FY 1996: Holocaust Museum $28,707,000 Kennedy Center $19,306,000 Nat'l Gallery of art $58,841,000

FY 1995: Holocaust Museum $26,609,000 Kennedy Center $19,306,000 Nat'l Gallery of art $59,918,000

So if you think that the upkeep of the U.S. Holocaust Museum in Washington, DC is privately funded, think again. Here is the phone # for the House Subcommittee in case you want to verify these numbers: (202) 225-3081.

Since the Holocaust has been made into a place for predominately Jewish victims, it means the American taxpayer is footing the bill for a religious shrine.

The Wall Street Journal Interactive Edition -- July 31, 1998 Museum of Woe

By JONATHAN MAHLER

This summer the U.S. Holocaust Memorial Museum, a scant five years after opening, welcomed its 10-millionth visitor. It was a milestone for the museum, all the more so when you stop to consider 80% of these visitors weren't even Jewish.

To what does the museum owe this success? The exhibits are, of course, powerful, and Steven Spielberg certainly did his part to inspire interest in the Holocaust with "Schindler's List." But the institution that is most likely
to be credited is--regrettably--the federal
government.

Situated on a prime piece of real estate along the Mall in Washington, the Holocaust Museum was created by a mandate from the U.S. government and receives 60% of its funding from Congress. More to the point, the museum derives a great deal of its cachet from the fact that it is, for all intents and purposes, an extension of the American
diplomatic apparatus.
Indeed, few foreign dignitaries pass through Washington these days without ambling down Raoul Wallenberg Place to pay their respects to the memory of European Jewry.

But the coziness of this relationship has come at a price, one that gets embarrassing political entanglement to the next. The recent squabble over the appointment of John Roth as director of the museum's Center for Advanced Holocaust Studies may have been the most widely publicized of these disputes, but it was by no means the first.

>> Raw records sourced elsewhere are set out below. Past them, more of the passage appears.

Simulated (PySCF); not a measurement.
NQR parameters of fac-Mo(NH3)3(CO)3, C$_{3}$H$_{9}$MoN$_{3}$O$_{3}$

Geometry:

The warning signs have, in fact, been there from the beginning. The first Holocaust Memorial
commission was created in 1978 by a contrite President Carter, who wanted to do right by the American Jews who had
protested, unsuccessfully, his administration's decision to sell F-15 fighter planes to Saudi Arabia.

The
museum's early
critics--most notably
the cultural editor of
the Forward,
Jonathan
Rosen--wondered about
the logic of building a
national
memorial, in America,
to the
genocide of European Jewry, and worried that
assigning the federal
government the task would inevitably transform the
museum into a pawn
of the State Department.

It didn't take long for such fears to be realized.
On the eve of the
dedication of the Holocaust Museum in April 1993,
Elie Wiesel assailed
the museum for inviting the president of Croatia,
Franjo Tudjman, to
participate in the ceremonies. Tudjman, recall, is
also something of a
Holocaust revisionist; he once wrote that
"selfishness, craftiness,
unreliability, miserliness, underhandedness and
secrecy" were the main
characteristics of Jews. The next day, Mr. Wiesel
himself used the
museum to political effect. During his address, he
challenged Mr.
Clinton's policy on Bosnia, directly addressing the
president, who was on
the dais with him, and announcing that, as a Jew,
he could not stand idly
by as Serbian forces waged a war of extermination
against its ethnic
enemies.

The consequences of the Holocaust Museum's forays
into the political
realm are often benign. Last year, for example, the
museum was chosen
as a venue for the festivities of the second
inaugural for President Clinton,
hosting "a select group of profound Americans,"
such as Cornel West and
Betty Friedan, with no apparent connection to the
Holocaust. But things
became a little stickier this year when the State
Department asked him to
roll out the red carpet for Yasser Arafat.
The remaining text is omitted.